Singapore Prime Minister on the Ukraine War

We met on Thursday with Singapore Prime Minister Lee Hsien Loong. Much of the Council on Foreign Relations conversation focused on Russia’s bloody aggression in Ukraine, as it apparently did in Lee’s meeting earlier in the week with President Biden.

Prime Minister Lee said Putin’s war has at least three major implications for the Asia-Pacific region - and beyond:

  1. Deranged leaders using historical grievances to justify invasions is a deadly business. After all, most nations in the Asia-Pacific region and around the world could claim such grievances as the basis for war. If this illogic pertains, Lee said “we’ll have many insecure countries.” 
  2. Putin’s war in Ukraine will continue to stress already prickly US-Sino relations, especially as China cowardly attempts to straddle both sides of the equation. 
  3. The situation finds some leaders considering developing nuclear weapons. These people believe that Libya's Gadaffi, for example, would not haven been toppled had he kept his limited nuclear arsenal in 2003. Some claim that Putin would not have invaded Ukraine if Kyiv still possessed nukes. Ukraine ceded its nukes to Russia as part of the 1994 Budapest Memorandum. Of course, there was always the question of how much command and control Moscow had of Ukraine’s nuclear weapons in the first place. Lee says people are understandably getting nervous, for example, when former Japanese Prime Minister Abe says Tokyo should consider developing a nuclear weapons capability. He added that polls in South Korea find a majority of citizens supporting nuclear development.

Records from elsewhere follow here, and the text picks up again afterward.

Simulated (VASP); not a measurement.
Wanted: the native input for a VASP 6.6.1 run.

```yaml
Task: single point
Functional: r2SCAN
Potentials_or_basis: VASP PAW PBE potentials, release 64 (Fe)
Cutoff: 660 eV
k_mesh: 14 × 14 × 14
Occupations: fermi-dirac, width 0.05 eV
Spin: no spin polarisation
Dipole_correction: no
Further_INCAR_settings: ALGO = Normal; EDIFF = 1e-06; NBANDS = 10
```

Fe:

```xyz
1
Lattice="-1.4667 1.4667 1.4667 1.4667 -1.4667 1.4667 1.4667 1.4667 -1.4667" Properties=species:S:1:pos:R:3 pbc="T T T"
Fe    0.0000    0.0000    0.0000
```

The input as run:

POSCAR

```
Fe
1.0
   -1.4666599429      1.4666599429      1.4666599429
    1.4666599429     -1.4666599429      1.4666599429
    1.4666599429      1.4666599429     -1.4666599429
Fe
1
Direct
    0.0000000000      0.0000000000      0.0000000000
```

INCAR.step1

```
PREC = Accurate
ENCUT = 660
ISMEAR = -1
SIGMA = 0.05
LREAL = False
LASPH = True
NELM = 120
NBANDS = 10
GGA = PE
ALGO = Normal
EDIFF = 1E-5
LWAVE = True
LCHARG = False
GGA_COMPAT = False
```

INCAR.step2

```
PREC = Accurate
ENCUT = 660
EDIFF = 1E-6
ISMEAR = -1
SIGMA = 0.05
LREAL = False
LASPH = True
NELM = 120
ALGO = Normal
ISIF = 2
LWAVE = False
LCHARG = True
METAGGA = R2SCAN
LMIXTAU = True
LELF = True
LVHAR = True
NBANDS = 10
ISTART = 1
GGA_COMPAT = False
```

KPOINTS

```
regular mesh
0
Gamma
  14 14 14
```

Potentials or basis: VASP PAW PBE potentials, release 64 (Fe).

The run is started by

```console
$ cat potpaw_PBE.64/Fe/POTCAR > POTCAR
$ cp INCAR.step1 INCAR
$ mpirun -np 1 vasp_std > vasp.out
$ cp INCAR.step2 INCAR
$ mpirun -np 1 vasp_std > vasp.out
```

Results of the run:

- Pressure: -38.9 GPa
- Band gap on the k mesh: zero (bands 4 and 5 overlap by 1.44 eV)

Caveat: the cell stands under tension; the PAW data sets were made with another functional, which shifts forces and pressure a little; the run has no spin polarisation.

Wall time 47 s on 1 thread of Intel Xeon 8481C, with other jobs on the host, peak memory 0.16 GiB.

Prime Minister Lee said that these "significant strategic recalibrations" born of Ukraine-inspired fear and anxiety are very dangerous. Clearly.


Singapore is a singular place, a gleaming, successful city-state with a diverse, highly productive population and, of course, just a continued whiff of paternalism and autocracy. It’s worth noting that Lee is the son of Singapore's first prime minister, Lee Kuan Yew.